Fred F. Fielding to Congress--You Can't Handle The Truth on the RNC Servers

Well it has been an interesting night. First we were told that a lot of the NRC emails, especially those of Karl Rove, have "inadvertently" gone missing. The New York Times reports that

The White House said Thursday that missing e-mail messages sent on Republican Party accounts may include some relating to the firing of eight United States attorneys
If they do, then the RNC email accounts were used on official government business, and not on political business. That is a violation of the Presidential Records Act. Numerous experts have said that while copies of the emails might have been "deleted" by Karl Rove and others from their machines, those deletes wouldn't affect backed up servers.
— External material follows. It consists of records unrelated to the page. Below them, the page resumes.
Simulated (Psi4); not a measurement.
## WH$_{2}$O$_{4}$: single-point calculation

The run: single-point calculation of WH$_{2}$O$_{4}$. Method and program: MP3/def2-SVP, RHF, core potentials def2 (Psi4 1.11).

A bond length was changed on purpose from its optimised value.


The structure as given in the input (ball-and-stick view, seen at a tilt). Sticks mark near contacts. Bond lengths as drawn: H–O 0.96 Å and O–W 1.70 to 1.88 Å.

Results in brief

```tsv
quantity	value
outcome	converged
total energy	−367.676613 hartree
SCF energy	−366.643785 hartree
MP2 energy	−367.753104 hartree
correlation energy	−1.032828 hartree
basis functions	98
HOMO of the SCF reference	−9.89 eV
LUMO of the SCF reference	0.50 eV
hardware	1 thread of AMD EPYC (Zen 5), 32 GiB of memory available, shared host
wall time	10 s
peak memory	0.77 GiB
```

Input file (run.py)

Apparently the White House didn't think about server back ups. The Times story says that White House's lawyer Fred F. Fielding, ever the champion of executive privilege, is now asserting that the White House controls the emails on the RNC servers and that the White House doesn't have to turn over e-mail messages that the Republican National Committee has archived. I guess he figures we, the people, can't handle the truth of what our employees have been trying to hide.

It is all very murky, but I suspect we are inching ever closer to a Constitutional showdown. Those never turn out well for Presidents trying to hide wrongdoing from the Congress. Just ask President Nixon.

TPMmuckraker says another document dump is coming. More documents sanitized for Karl's protection. When do the subpoenas start flying? I think we can handle the truth.